With real estate, it's different. While real estate can still have it's ups and downs, real estate for the most part is slower to react to sudden changes. If you are paying attention and know what to look for, you can see market trends way before they happen, and this allows you time to react or formulate a plan to either cut-back, sell or exchange. Maximizing your return on investment, or your cash-on-cash return, is essentially the key.
Additionally, real estate is not as liquid as other investments. That means that it is not a quick buy-and-sell transaction like stock. When you sell liquid investments, you earn cash quickly, therefore you are taxed at a very high capital gains rate. With real estate, gains are realized at a much slower rate, which makes your tax exposure significantly less, compared to other investments.
Reason #8 - Hedge Against Inflation
For most people, they may feel that the most practical thing to do, is take your money and put it into a savings bond or bank account that yields 2 to 3 percent per year. The main argument here is that this type of investing, is what most people consider "safe", or at least safer than other types of investments. The problem with this type of thinking, is that you don't make any money. This is because of one word, inflation.
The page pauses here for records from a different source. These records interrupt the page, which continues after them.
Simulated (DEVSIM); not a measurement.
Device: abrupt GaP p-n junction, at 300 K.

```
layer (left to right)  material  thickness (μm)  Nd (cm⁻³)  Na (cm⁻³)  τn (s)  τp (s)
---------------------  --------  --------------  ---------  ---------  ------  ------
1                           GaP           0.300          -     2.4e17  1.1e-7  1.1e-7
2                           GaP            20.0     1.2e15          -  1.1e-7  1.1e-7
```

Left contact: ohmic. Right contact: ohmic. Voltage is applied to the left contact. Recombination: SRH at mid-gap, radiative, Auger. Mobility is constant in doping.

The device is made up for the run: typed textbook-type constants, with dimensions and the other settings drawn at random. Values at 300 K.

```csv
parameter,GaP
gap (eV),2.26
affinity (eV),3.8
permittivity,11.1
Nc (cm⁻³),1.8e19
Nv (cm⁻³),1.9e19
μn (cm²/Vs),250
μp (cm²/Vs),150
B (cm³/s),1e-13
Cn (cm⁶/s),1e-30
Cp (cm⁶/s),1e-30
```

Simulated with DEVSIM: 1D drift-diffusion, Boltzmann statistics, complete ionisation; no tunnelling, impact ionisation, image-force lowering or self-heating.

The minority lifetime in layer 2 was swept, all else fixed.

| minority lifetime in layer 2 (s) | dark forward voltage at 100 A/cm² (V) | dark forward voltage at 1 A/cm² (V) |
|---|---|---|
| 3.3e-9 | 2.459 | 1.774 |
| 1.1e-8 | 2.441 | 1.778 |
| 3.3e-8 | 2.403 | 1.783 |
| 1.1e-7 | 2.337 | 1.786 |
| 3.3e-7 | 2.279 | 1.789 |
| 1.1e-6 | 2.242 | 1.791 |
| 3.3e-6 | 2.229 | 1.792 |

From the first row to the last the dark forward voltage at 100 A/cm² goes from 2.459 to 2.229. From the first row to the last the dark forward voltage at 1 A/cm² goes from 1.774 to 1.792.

Inflation is the price of goods on things like cars, food, clothes, and so forth measured against a standard of ability to purchase those goods. For example, the price of gas has basically risen fairly heavy recently. Of course, this depends on where you live, but for most people there has been at least a $2 to $3 increase in just over one year. Really when you think about it, that's a 50 percent increase! Did your salary at work increase by 50 percent? What this means, is you have less purchasing power when it comes to gas, than I did a year ago. This is because your dollar doesn't buy as much gas as it used to.
Now you may feel that using gas is a fairly extreme example, but it drives home an important point - that the price for consumer goods has consistently risen at a fairly consistent rate. To put it simply, you are actually losing your wealth because inflation is higher than your returns. Any gain in interest is wiped out by the rising cost of living. You are not becoming wealthier, you are just maintaining.
Another important fact to consider is that only time inflation was negative over the last century was during the Great Depression. If you factor that out, inflation has historically risen by 4.1 percent per year. Which means, if you have your money in a savings account earning 3% interest per year, you are actually losing money. Because the cost of good is growing faster than the value of your money.
The beauty of real estate is that it is a tangible asset (rent is a tangible asset, much like gas, food, and clothing). What does that mean? It means that your tangible goods (i.e rent), will rise at the rate of inflation or much higher, just like other tangible consumer goods. Historically real estate has risen at 6 percent per year - a full 2 to 3 percent higher than inflation. And that is just appreciation. That doesn't take into consideration the cash flow you generated from a real estate investment, nor the tax advantages, depreciation, and tax-deductible mortgage interest. So, do you still think that real estate is an "unsafe" investment?
Often times, even real estate investments that perform poorly will still perform better than what many people consider a "safe" investment (i.e. bonds, stocks or mutual funds).
REASON #7 - Asset Protection
There are a number of ways to legally protect your real estate investment that cannot be utilized with other standard investments. For instance, with stocks and bonds, if the company that you have invested with, has a bad year, then you are simply out of luck.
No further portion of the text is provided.